Introducing Azoth: A Deterministic EVM Bytecode Obfuscator

August 22, 2025 by Samuel Alake

We're excited to introduce Azoth, an open-source EVM bytecode obfuscator. It preserves contract logic while dissolving recognizable patterns, making reverse engineering at scale costly and impractical.

Preface

I first came across the term program obfuscation in this blog post: Programmable Cryptography I around November 2024, and I was hell-bent on practically proving the concept. Next thing I know, Mirage

Here's an analogy for Mirage: say Alice wants to make an on-chain transaction such that an outside observer cannot easily tell if Alice's on-chain action is a privacy-seeking transaction or just business as usual. Mirage is how Alice gets that executed. In Mirage, users fulfill their transactions by executing contracts whose runtime bytecode has been obfuscated on the EVM.

Wait, why is bytecode obfuscation needed?

Ethereum smart contracts are public by design. Once deployed, anyone can inspect their bytecode and reverse engineer the logic, function selectors, and control-flow structure. For most projects, this transparency is part of the trust model. But for Mirage, it's a liability. Mirage's privacy guarantees depend on preventing outside observers from distinguishing a privacy-seeking transaction from an ordinary one.

The danger is simple: if Mirage bytecode looks recognizable, an adversary can tag it and trace every interaction. That breaks privacy before it starts. Obfuscation flips the economics. Reverse engineering one contract is possible, but at scale it's a losing game.

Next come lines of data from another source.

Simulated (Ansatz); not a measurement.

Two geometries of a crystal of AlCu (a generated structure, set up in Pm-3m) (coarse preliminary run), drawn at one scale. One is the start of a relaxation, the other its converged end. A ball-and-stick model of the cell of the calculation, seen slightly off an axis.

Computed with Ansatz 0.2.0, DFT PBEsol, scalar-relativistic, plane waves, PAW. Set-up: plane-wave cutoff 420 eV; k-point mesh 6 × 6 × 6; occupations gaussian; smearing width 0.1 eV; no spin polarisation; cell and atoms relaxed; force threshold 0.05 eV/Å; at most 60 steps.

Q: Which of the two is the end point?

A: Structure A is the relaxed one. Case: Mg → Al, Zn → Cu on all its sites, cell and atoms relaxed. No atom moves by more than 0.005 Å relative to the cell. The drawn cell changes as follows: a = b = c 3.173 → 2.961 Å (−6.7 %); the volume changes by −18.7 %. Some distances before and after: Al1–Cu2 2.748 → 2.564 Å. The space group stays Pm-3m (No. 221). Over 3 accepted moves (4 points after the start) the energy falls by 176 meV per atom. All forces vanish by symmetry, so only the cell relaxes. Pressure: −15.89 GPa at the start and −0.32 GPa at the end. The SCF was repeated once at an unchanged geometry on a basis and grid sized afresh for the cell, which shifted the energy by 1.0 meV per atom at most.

This is where bytecode obfuscation becomes essential: it makes reverse engineering and signature-based detection materially harder while maintaining functionality. It ensures that function dispatchers, control flow, and constants are concealed, so a Mirage contract looks statistically similar to unrelated contracts on-chain. And because Mirage's contracts are open-source and auditable, there is no new trust assumption. You can enjoy the benefits of obfuscation while keeping it fully trustless.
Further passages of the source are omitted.